Movie Reviews by Michael Phillips

Bolt Movie Review & Trailer

Like so many Disney animated features across decades of nightmare-addled preteen moviegoing, "Bolt" is consumed with abandonment issues.

I felt abandoned just watching it.

It's a seriously withholding action comedy, stingy on the wit, charm, jokes, narrative satisfactions and animals with personalities sharp enough for the big screen, either in 2-D or 3-D.

I saw it in 3-D, which helped, especially with an early, massively destructive chase through the streets and freeways of Los Angeles.

 

Plus, the herky-jerky movements in the head and neck region of three credulous pigeons -- those were funny.

But the story! A mess. And the pathos! Stop! I give, I give!

Voiced by John Travolta, the chief asset in a bland ensemble struggling with its material, Bolt is a fuzzy American white shepherd, the headliner of his own TV show co-starring his longtime owner, Penny, voiced by Miley Cyrus.

Bolt has never been informed by Penny or his greasy handlers that his life-or-death adventures are fake, so when the cameras (which he never sees) stop rolling, he maintains constant vigilance, on the lookout for the show's nemesis (Malcolm McDowell).

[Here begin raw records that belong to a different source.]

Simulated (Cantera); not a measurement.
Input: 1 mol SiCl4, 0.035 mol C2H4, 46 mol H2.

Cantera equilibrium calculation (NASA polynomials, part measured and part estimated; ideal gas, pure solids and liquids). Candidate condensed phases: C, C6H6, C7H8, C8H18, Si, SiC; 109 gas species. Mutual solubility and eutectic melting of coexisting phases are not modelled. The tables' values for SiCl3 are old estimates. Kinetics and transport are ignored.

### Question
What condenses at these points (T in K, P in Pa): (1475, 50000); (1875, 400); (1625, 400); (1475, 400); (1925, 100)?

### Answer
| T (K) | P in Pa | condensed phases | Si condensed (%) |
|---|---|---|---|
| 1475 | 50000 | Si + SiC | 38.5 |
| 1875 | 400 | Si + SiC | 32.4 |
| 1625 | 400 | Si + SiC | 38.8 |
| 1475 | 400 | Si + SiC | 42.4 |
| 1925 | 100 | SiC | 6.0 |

This dog never relaxes. He's always tense. He's the star of his own depressing version of "The Truman Show."

Screenplay complications of no particular distinction separate Bolt from Penny, sending him to New York City in a parcel stuffed with Styrofoam. There he confronts the perils of a new environment, where his "super-bark" and "Six Million Dollar Dog"-type powers, which he believes to be real, are useless. This brings us to the question of realism. "Bolt," directed by Chris Williams and Byron Howard, depicts urban landscapes of photorealistic detail, then plops cartoon critters and "Wall-E"-inspired puffy human beings in front of those landscapes. What good is the realism? It's no fun to see Bolt ram his head into a fence or a metal crate, over and over. The story is a protracted exercise in canine frustration. When the perpetually nerve-racked dog hero dangles his frenemy, the cat Mittens (voiced by Susie Essman), over a busy freeway, the bit is neither amusing nor the right kind of suspense.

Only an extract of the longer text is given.